The Yankees are hoping that Severino will pitch better than Hughes, who allowed four runs and seven hits, lasting only 4 1/3 innings, and taking the loss.  One scout who has watched Severino pitch often in 2015, where he went a combined 9-2 with a 2.45 ERA between Double-A Trenton and Triple-A Scranton Wilkes/Barre, certainly seems to think he will be able to perform expectations, calling Severino the best pitching prospect he has seen all season:

"I love Severino.  He is the best pitching prospect I have seen all year.  The power fastball is around 94 to 96 mph, and he can get it to 97.  The breaking ball and changeup are good.  He is not a physical guy, but everything is quiet.  The changeup is the last pitch to develop, and this year he is using it against left-handed hitters."

Another scout who has watched Severino pitch this year understood why the team wouldn’t trade Severino at the deadline after watching him go 7-0 with a 1.91 in 11 Triple-A starts, noting that Severino should be around for a while:

"He is an excellent prospect with a power arm and potential for plus command and control.  Secondary pitches are impressive.  Provided he stays healthy, he will have a long and successful major league career."

While the Yankees are hoping Severino doesn’t pitch like Hughes did in his debut, they surely would accept a debut similar to that of former-Yankee Dwight Gooden‘s similarly hyped 1982 debut for the crosstown-rival New York Mets.  Gooden, who went five innings allowing just one run and three hits, while picking up five strikeouts in a 3-2 victory versus the Houston Astros, advised Severino to do what has gotten him to this point, but recalled nerves:

"Don’t pay attention to the names on the back of the jerseys.  You are here for a reason, don’t pay too much attention to the scouting reports and pitch to your strengths.  I asked how far the Astrodome was and they said three miles.  I walked and jumped the fence.  The security guards wanted to know what I was doing.  I told them I was pitching for the Mets that night.  That night and the All-Star Game were the most nervous I have ever been, more than the World Series."

More recently, another Met, Noah Syndergaard, debuted on May 12 around similar hype, allowing three runs across 5 1/3 innings, taking the loss against the Chicago Cubs.  Syndergaard’s advice to Severino?  The game is played the same at every level:

"I would tell him it’s basically the same game.  People will tell you that time and time again, but you don’t realize it until you get here.  Until I was warming up at Wrigley, I was real nervous, and then all of a sudden I got out there and it was as normal as ever.  There is always that hype you would like to live up to.  He’s highly touted, and it’s nice to live up to those expectations with that title of being a prospect coming up."

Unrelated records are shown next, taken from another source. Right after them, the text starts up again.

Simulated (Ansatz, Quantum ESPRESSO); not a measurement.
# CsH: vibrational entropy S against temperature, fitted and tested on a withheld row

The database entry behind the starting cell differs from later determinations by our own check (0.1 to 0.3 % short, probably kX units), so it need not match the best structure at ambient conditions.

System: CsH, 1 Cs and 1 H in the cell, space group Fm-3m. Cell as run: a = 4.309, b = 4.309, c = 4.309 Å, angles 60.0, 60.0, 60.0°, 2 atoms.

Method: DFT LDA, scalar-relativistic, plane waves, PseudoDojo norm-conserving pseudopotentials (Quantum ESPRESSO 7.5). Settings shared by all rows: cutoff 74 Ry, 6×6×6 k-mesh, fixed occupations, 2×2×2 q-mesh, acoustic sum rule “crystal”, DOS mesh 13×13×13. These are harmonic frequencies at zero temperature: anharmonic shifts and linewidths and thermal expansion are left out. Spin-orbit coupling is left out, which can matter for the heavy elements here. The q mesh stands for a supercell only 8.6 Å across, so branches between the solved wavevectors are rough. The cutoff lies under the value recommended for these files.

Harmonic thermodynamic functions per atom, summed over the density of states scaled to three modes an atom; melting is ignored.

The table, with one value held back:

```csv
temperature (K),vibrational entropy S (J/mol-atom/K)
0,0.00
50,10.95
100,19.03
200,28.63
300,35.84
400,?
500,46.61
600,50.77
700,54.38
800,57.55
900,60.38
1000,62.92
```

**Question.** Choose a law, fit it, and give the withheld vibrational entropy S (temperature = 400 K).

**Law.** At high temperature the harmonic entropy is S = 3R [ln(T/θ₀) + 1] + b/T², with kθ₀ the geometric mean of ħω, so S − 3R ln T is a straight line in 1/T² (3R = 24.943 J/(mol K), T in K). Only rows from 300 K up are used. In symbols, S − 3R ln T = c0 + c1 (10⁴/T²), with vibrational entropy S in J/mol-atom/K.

Fans and scouts are excited for the debut of Severino, who is surely soaking up the advice of similarly hyped pitchers who have debuted for New York teams, and the Yankees GM Brian Cashman admitted similar excitement, but added that the organization isn’t expecting Severino to be an ace:

"We are excited, but at the same time he is a young kid.  He is not a finished product, but obviously has talent.  He has a high ceiling.  You hope he helps us every five days and gives us a chance to win.  I wouldn’t expect a number one or number two type starter."

These words sound similar to what the GM said after signing Masahiro Tanaka, and even with injury-related setbacks, that move has worked out well for the team.  While the hype around Severino’s debut could prove to be a distraction, fans are hoping that it will be a strong outing, and the first of many in pinstripes for Severino.